Spatially heterogeneous learning by a deep student machine

Despite the spectacular successes, deep neural networks (DNN) with a huge number of adjustable parameters remain largely black boxes. To shed light on the hidden layers of DNN, we study supervised learning by a DNN of width $N$ and depth $L$ consisting of perceptrons with $c$ inputs by a statistical mechanics approach called the teacher-student setting. We consider an ensemble of student machines that exactly reproduce $M$ sets of $N$ dimensional input/output relations provided by a teacher machine. We analyze the ensemble theoretically using a replica method (H. Yoshino (2020)) and numerically performing greedy Monte Carlo simulations. The replica theory which works on high dimensional data $N \gg 1$ becomes exact in 'dense limit' $N \gg c \gg 1$ and $M \gg 1$ with fixed $\alpha=M/c$. Both the theory and the simulation suggest learning by the DNN is quite heterogeneous in the network space: configurations of the machines are more correlated within the layers closer to the input/output boundaries while the central region remains much less correlated due to over-parametrization. Deep enough systems relax faster thanks to the less correlated central region. Remarkably both the theory and simulation suggest generalization-ability of the student machines does not vanish even in the deep limit $L \gg 1$ where the system becomes strongly over-parametrized. We also consider the impact of effective dimension $D(\leq N)$ of data by incorporating the hidden manifold model (S. Goldt et al (2020)) into our model. The replica theory implies that the loop corrections to the dense limit, which reflect correlations between different nodes in the network, become enhanced by either decreasing the width $\ N$ or decreasing the effective dimension $D$ of the data. Simulation suggests both leads to significant improvements in generalization-ability.

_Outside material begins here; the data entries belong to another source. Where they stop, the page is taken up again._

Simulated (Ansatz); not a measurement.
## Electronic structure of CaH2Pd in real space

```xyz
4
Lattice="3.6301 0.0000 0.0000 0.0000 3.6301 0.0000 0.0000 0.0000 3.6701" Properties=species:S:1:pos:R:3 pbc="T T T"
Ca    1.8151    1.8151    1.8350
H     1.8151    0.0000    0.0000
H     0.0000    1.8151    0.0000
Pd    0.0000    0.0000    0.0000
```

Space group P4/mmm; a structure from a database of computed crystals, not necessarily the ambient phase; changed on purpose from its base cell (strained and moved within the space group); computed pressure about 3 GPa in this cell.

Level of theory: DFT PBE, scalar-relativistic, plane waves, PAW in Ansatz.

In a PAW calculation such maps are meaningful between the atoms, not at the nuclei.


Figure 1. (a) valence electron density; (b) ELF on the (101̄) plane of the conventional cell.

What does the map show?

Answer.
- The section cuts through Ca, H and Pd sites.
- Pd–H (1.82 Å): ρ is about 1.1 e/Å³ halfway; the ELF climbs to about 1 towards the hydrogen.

翻译：尽管取得了显著成功，但包含大量可调参数的深度神经网络（DNN）在很大程度上仍是黑箱。为揭示DNN隐藏层的工作机制，我们采用一种称为教师-学生设置的统计力学方法，研究由输入数c的感知器构成的宽度为N、深度为L的DNN的监督学习过程。我们考虑一个学生机器集成，该集成能精确复现教师机器提供的M组N维输入/输出关系。我们通过复制方法（H. Yoshino (2020)）从理论上分析该集成，并采用贪婪蒙特卡罗模拟进行数值研究。适用于高维数据（N≫1）的复制理论在固定α=M/c的“稠密极限”（N≫c≫1且M≫1）下变得精确。理论与模拟均表明，DNN的学习过程在网络空间中表现出显著异质性：靠近输入/输出边界的层内机器配置相关性更强，而由于过度参数化，中心区域的相关性则弱得多。得益于相关性较弱的中心区域，足够深的系统能更快松弛。值得注意的是，理论与模拟均揭示了学生机器的泛化能力即使在深度极限（L≫1）下——此时系统呈现强过度参数化——也不会消失。我们还通过将隐藏流形模型（S. Goldt等人 (2020)）融入我们的模型，考虑了数据有效维度D（≤N）的影响。复制理论表明，通过减小宽度N或降低数据有效维度D，网络不同节点间相关性的回路修正（即对稠密极限的修正）会增强。模拟结果显示，这两种策略均能显著提升泛化能力。